Writer-director Fatrick Tabada knows exactly what he’s doing. The screenplay is tight (heh!), provocative, and self-aware. There’s no attempt to soften Ena’s ignorance. The film lets her spiral, confront, and eventually unravel in ways that are uncomfortable but necessary. This isn’t just about gender anymore. It’s about control, pride, and what happens when your idea of worth is built on excluding others.
"Ena isn’t a villain in the comic book sense. She’s the kind of woman who believes she's “just being honest” while denying others their humanity. The brilliance of Flower Girl is how it lets her dig her own hole, slowly, absurdly, until she has no choice but to look up."

Sue Ramirez is nothing short of a revelation. She doesn’t flinch. Whether it’s in the raunchiest scenes or the most painfully honest ones, she leans in completely. Ena is not an easy character to love, but Sue gives her complexity, humor, and vulnerability in equal measure. The camera doesn’t just love her, it trusts her. And she delivers.
Kara Moreno’s cinematography is chef’s kiss. The visual effects give just the right amount of sparkle to the film’s surreal tone without pulling focus. Every frame feels intentional, even when it’s completely unhinged.
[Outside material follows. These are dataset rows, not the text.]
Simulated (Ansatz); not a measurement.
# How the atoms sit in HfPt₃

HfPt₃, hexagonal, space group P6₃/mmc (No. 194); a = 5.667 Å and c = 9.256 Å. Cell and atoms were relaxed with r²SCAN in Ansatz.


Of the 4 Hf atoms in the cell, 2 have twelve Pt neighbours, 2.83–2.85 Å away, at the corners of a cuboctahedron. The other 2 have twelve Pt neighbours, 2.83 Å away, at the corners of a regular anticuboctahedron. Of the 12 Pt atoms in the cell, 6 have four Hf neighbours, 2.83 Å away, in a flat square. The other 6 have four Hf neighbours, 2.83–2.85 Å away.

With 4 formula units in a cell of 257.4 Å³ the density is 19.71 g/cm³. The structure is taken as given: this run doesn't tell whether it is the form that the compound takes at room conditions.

Beneath the glitter and absurdity is a sharp, urgent commentary on identity and the politics of visibility. The film engages with conversations around the SOGIE Bill, not as a talking point, but as lived tension. Tabada writes with clarity and compassion, never once falling into didactic territory. It’s entertaining, yes, but it’s also one of the most quietly radical things we’ve seen on a local screen this year.

And for women watching, especially those who’ve ever felt they had to prove their womanhood, it hits deep.
"Flower Girl reminds us that femininity is not owed, earned, or anatomical. It is felt, lived, defined on your own terms."
Ena’s loss isn’t just physical. It’s symbolic of the illusion of control. And her journey, as bizarre as it gets, is about confronting that illusion.
There’s no tidy ending. No swooping savior. No final speech wrapped in redemption. Just a shift in perspective, and that’s what makes it powerful.
Flower Girl is unafraid to be messy. And in that mess, it finds clarity.